An American Master Returns Home
by Nick Mathis
The upcoming exhibition, Enchanted Garden: Enamels by an American Master is a celebration of the art and legacy of artist, craftsman, mentor, and teacher Karl Drerup, that returns his work to the public view.
On display at PSU’s Karl Drerup Art Gallery from August 15, 2007 through October 27, 2007, the exhibition will feature the jewel-like painted enamels that brought national attention to Drerup in the mid-20th century. The exhibition will also include examples of Drerup’s graphic art, painting, and ceramics to illustrate the intellectual and aesthetic unity and artistic virtuosity of the artist’s body of work.
Portrait of the Artist
Born in Germany in 1904, Drerup studied drawing and engraving in the applied art school in Munster. He earned a graduate degree in graphic arts from the United State Schools for Fine and Applied Arts in Berlin and a second graduate degree in painting from the Accademia di Belle Arti in Florence, where he became interested in majolica, glazed earthenware vessels and tiles with colorful painted decoration. By the early 1930s, Drerup was exhibiting his majolica pieces in Italy and Germany.
It was around this time that Drerup met and fell in love with Gertrude Lifmann, a young German woman studying in Rome. Gertrude was Jewish and the 1930s were a dangerous time for German Jews. To escape the fascist menace, Drerup and Gertrude moved first to Madrid, then to the Canary Islands, where Drerup became part of the artistic community and exhibited paintings with such renowned modern artists as Salvador Dali,Wassily Kandinsky, Paul Klee, and Max Ernst. By 1937, even the Canary Islands were not safe, and the Drerups left for New York City and security.
Success in the States
Once in America, Drerup enjoyed almost instant success as a painter of ceramics. In 1939, he won an important prize at the eighth National Ceramic Annual and was featured in three art periodicals. Drerup also exhibited ceramics at the New YorkWorld’s Fair of 1939–40. By this time, he had begun studying enameling, the process of fusing powdered glass to a metal support that goes back to the ancient Egyptians, Celts, Greeks, and Chinese.
Throughout the 1940s and 1950s, his enamels won prizes at the National Ceramic Annual shows and other exhibitions; he had one-man shows at museums in Baltimore,
Seattle, San Diego, and elsewhere; Craft Horizons (now American Craft) featured him in its February 1957 issue, and in 1958, he became one of several dozen craftsmen to represent American craft at the Brussels World’s Fair. Arts and crafts scholars generally credit Drerup with reviving interest in enamels in the United States and of establishing the highest standards of enameling practice.

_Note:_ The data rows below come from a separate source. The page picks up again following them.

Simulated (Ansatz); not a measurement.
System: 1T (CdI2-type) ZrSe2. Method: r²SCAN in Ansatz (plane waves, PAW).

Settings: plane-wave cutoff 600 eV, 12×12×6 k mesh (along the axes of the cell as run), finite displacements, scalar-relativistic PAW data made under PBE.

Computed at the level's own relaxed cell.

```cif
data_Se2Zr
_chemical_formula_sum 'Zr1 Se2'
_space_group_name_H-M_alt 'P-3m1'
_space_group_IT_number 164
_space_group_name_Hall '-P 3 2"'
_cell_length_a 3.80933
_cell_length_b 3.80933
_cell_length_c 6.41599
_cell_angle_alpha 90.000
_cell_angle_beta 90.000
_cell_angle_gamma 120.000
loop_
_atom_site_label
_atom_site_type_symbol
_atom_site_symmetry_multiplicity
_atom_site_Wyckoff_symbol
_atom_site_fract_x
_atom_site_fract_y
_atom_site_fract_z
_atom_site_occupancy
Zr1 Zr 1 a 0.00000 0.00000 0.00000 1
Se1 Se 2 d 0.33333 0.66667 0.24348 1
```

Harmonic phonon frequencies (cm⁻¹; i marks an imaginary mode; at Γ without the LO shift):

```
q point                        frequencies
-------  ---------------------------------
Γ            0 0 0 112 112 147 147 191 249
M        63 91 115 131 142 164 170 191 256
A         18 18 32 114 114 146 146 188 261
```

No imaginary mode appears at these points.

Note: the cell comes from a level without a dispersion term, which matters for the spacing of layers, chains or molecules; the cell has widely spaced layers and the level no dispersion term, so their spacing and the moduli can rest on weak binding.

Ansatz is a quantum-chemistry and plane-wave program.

Drerup was instrumental in the developing American crafts movement, and in 1945 he accepted the invitation of the League of New Hampshire Craftsmen director to move to New Hampshire. He and Gertrude settled in Thornton, and Drerup soon began offering drawing workshops at Plymouth Teachers College. In 1948, Drerup founded the art department, which he directed and developed over many years.
According to art professor Terry Downs, Drerup was a reservoir of energy, ideas, and motivation. He was preparing future art teachers and trained students in all the arts: drawing, painting, printmaking, sculpture, and ceramics. He was, Downs said, “the epitome of Plymouth’s motto, Ut Prosim [That I May Serve], an artist in service to other artists.”
The impact of Drerup’s service to other artists extended well beyond Plymouth, as Drerup Art Gallery Director Catherine Amidon noted. “It’s fitting that this exhibition
coincides with the 75th anniversary of the League of New Hampshire Craftsmen, to which he contributed so much through his mentoring of New Hampshire crafts figures like Gerry Williams, and his friendship with Ed and Mary Scheier at UNH. Through his regional ties and national exhibitions, he truly was a catalyst for the American craft
movement of the mid-20th century.”
A Living Treasure
For over four decades, Drerup helped guide the careers of a generation of ceramicists and enamelists, and continued to produce significant works of art and to be a force within the now well-established American crafts movement. In 1961, Drerup was one of eight craftsmen chosen by the Brooklyn Museum of Art as a Master of Contemporary American Crafts. In 1986, Plymouth State named its art gallery after the renowned artist and awarded him an honorary doctorate, and in 1989, Drerup became the second recipient of the New Hampshire Living Treasure award presented by the New Hampshire State Council on the Arts and the governor. In 1995, he was
elected a Fellow of the American Craft Council, one of the highest honors bestowed on craftsmen in this country.
Karl Drerup died in 2000, leaving an indelible mark on American arts and crafts and on the memories of countless colleagues, students, and friends across campus and throughout the world.